Boeing Executives Acknowledges "Mistakes" Involving 737-Max 8 Jets

Boeing Holds Annual Shareholders Meeting In Chicago

Boeing Holds Annual Shareholders Meeting In Chicago

Boeing's chief executive, Dennis Muilenburg said on Sunday that the company made a "mistake" in handling an issue with a cockpit warning light on its 737 Max 8 jets after two planes crashed within six months of each other, killing 346 people.

On Monday, Boeing's head of commercial aircraft, Kevin McAllister, went even further, apologizing for the passenger deaths at a press conference at the Paris Air Show.

"We are very sorry for the loss of lives as a result of the tragic accidents," McAllister said, referring to the October 2018 crash of a Lion Air Max in the Java Sea and the March 2019 crash of an Ethiopian Air 737 Max. "Our priority is doing everything to get this plane safely returned to service. It is a pivotal moment for all of us."

McAllister also apologized to the airlines who purchased the 737 Max 8 jets, until they were grounded worldwide following the two crashes.

"I'm sorry for the disruption," McAllister said on Monday.

The main issue appears to be flight control software used by the newest model of Boeing's 737 narrow body jet. The 737 Max 8 was redesigned to use more efficient engines, set in a different position that previous generations. That created a difference in how the 737 flew. But instead of re-qualifying the newly designed airplane with the FAA, Boeing sold the aircraft as an updated model of the 737, despite the differences in how the planes flew.

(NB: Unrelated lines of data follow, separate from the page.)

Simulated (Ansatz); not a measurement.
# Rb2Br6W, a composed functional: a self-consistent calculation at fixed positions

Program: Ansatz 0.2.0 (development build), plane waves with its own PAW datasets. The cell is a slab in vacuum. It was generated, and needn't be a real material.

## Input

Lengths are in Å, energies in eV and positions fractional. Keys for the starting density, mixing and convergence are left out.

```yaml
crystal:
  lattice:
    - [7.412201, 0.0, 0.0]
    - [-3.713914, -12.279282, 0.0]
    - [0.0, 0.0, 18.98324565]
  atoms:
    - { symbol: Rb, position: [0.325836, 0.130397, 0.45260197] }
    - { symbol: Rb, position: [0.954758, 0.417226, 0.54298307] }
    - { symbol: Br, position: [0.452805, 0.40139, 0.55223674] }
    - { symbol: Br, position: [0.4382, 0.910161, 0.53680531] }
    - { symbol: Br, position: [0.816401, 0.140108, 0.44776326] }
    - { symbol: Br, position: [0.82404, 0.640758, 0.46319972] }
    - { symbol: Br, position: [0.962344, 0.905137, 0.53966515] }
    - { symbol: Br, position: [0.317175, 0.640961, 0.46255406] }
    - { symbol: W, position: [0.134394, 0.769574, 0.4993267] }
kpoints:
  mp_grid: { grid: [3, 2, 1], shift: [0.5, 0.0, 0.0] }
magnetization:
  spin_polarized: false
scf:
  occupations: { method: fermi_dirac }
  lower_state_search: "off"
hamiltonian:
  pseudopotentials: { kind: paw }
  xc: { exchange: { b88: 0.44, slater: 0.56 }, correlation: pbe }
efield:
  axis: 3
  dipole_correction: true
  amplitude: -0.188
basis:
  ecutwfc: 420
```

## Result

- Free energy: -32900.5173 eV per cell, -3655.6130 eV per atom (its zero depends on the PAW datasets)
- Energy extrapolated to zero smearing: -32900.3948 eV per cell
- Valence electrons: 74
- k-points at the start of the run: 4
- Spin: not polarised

To address the problem, Boeing designed a new system known as Maneuvering Characteristics Augmentation System (MCAS), which acts as an anti-stall feature to counteract the 737 Max's tendency to pitch up while in flight. However, bad data from the jet's sensors could activate the anti-stall feature, which is what is believed to have caused the two recent plane crashes.

A cockpit warning light designed to alert pilots to the MCAS activating, was not installed on the Lion Air or Ethiopian Air flights. Software would trigger the MCAS when it detected the plane was flying at an angle that increased the likelihood of a stall. However, the light, which was supposed to be standard on all jets, only worked for airlines who purchased the safety feature at an additioanl cost.

American Airlines and Southwest Airlines say they won't fly the 737 MAX 8 until at least early September. Both airlines previously announced they would resume flights in August, however that does not appear to be the case any longer. American had to remove about 115 flights from its schedule, with Southwest removing about 100 daily flights from its schedule.